Everybody is talking about Big Data these days. With the amount of unstructured data that we deal with is getting enormously high, as software architects, we need to keep a tab on what “Big Data” technologies can offer. In the Big Data landscape, Hadoop has become the de-facto  technology that almost everybody needs to know. It is the core and it is “open-source”.

I recently did a meet-up on what Big Data can offer at my work place and you too can have a glimpse by going to the following link:

http://www.slideshare.net/crishantha/meetup11-big-data

I hope it will help you to kick start Big Data learning.

If you are new to Hadoop, the best possible resource that I have come across to get you started is the following blog article by Michael G. Noll. (http://www.michael-noll.com/tutorials/running-hadoop-on-ubuntu-linux-single-node-cluster/ – Running Hadoop on Ubuntu – Single Node Cluster)

The summarized steps of the above article and my own experiences are summarized below.

Prerequisites

1. Since Hadoop is a Java based application, Check the Java version of the instance that you are intending to install Hadoop. It should be having JDK 1.5 or above version.
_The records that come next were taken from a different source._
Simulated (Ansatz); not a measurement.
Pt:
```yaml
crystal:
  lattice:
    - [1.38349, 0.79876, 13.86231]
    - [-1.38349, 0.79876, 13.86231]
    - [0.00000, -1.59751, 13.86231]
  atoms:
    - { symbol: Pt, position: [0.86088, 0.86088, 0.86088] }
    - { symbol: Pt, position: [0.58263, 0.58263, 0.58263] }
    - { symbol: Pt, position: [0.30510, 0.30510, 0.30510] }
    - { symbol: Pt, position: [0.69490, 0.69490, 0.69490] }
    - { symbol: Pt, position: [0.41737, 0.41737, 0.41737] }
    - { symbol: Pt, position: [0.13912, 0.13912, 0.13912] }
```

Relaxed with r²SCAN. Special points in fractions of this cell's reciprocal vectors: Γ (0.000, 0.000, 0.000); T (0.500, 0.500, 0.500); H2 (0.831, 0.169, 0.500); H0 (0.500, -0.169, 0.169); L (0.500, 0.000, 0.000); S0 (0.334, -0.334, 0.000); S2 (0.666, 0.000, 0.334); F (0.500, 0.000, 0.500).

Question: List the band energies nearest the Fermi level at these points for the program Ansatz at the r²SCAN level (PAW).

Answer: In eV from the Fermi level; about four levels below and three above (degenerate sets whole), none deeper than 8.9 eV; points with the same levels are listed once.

2. Add a separate user and a group dedicated to Hadoop work. Here the group is called “hadoop” and the user is called “hduser”

$ sudo addgroup hadoop
$ sudo adduser --ingroup hadoop hduser

3. Enable SSH access to localhost for the hduser

$ su - hduser
$ ssh-keygen -t rsa -P ""
$ cat /home/hduser/.ssh/id_rsa.pub >> /home/hduser/authorized_keys
$ ssh localhost

The above will create a public/private key-pair for secure communication via SSH. By executing the above command you basically create a directory ‘/home/hduser/.ssh’ and the private key is in ‘/home/hduser/.ssh/id_rsa’ and the public key is in ‘/home/hduser/.ssh/id_rsa.pub’ respectively. Thereafter, the public key should be moved to the authorized_keys to activate your public key to your local machine/instance.

Installation

1. Download Hadoop from the Apache Hadoop mirrors and store in a folder of your choice. I am using hadoop-1.2.1.tar.gz distribution here.

$ cd /usr/local
$ sudo tar xzf hadoop-1.2.1.tar.gz
$ sudo mv hadoop-1.2.1 hadoop
$ sudo chown -R hduser:hadoop hadoop

2. Set the environment using $HOME/.bashrc

# Set JAVA_HOME and HADOOP_HOME
export JAVA_HOME=/usr/local/jdk1.6.0_37
export HADOOP_HOME=/usr/local/hadoop

# Some convenient aliases and functions for running Hadoop-related commands
unalias fs &> /dev/null
alias fs="hadoop fs"
unalias hls &> /dev/null
alias hls="fs -ls"

# If you have LZO compression enabled in your Hadoop cluster and
# compress job outputs with LZOP (not covered in this tutorial):
# Conveniently inspect an LZOP compressed file from the command
# line; run via:
#
# $ lzohead /hdfs/path/to/lzop/compressed/file.lzo
#
# Requires installed 'lzop' command.
#
lzohead () {
    hadoop fs -cat $1 | lzop -dc | head -1000 | less
}

# Add Hadoop bin/ directory to PATH
export PATH=$JAVA_HOME/bin:$HADOOP_HOME/bin:$PATH

2. Check the Hadoop installation – You can check the installation using the following command.

$ hadoop version

3. Configure HDFS – After installing and setting up the initial hadoop environment, you are required to set the environment for HDFS. Here, there are some configuration files to be edited. However this is the minimum level configuration that you required to edit to get one Hadoop instance up an running with HDFS.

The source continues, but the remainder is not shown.